In the current setting where foreign exchange is available for almost anything, one has to say that there seems to be hardly any advantage of having a resident foreign currency (domestic) account, for any resident who is not undertaking regular forex transactions.
However those who do undertake regular foreign currency transactions might benefit as it saves them not only the cost of converting rupees into forex and then back to rupees, (conversion cost) but also some very valuable time.

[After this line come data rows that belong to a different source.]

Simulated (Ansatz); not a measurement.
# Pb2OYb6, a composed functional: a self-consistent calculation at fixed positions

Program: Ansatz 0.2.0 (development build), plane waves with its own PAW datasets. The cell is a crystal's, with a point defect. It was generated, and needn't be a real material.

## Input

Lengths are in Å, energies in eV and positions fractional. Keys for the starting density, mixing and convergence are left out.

For reasons best known to the R.B.I. no interest will however be paid on the balances in these accounts, even at a time when the interest rates are at an all time low, and for this reason it might not make any sense to have a forex account when any currency can be converted into rupees, and invested with better returns in any interest bearing account. All it takes to buy forex from a bank is a legitimate purpose. Besides with the rupee currently showing strength against the dollar, the possibility of making exchange gains by holding foreign currency is a matter of pure gamble. However the new facility's progress shall be checked after a year and the scheme may be further modified or liberalized after the R.B.I. gets in a years feedback, and only time will tell if these accounts become interest bearing in a year or that the scheme is pulled back.
Regardless of what happens one may currently feel that the days ahead may have overseas investment by resident Indians and it may not take long before a resident Indian can have a shareholding in companies like Microsoft.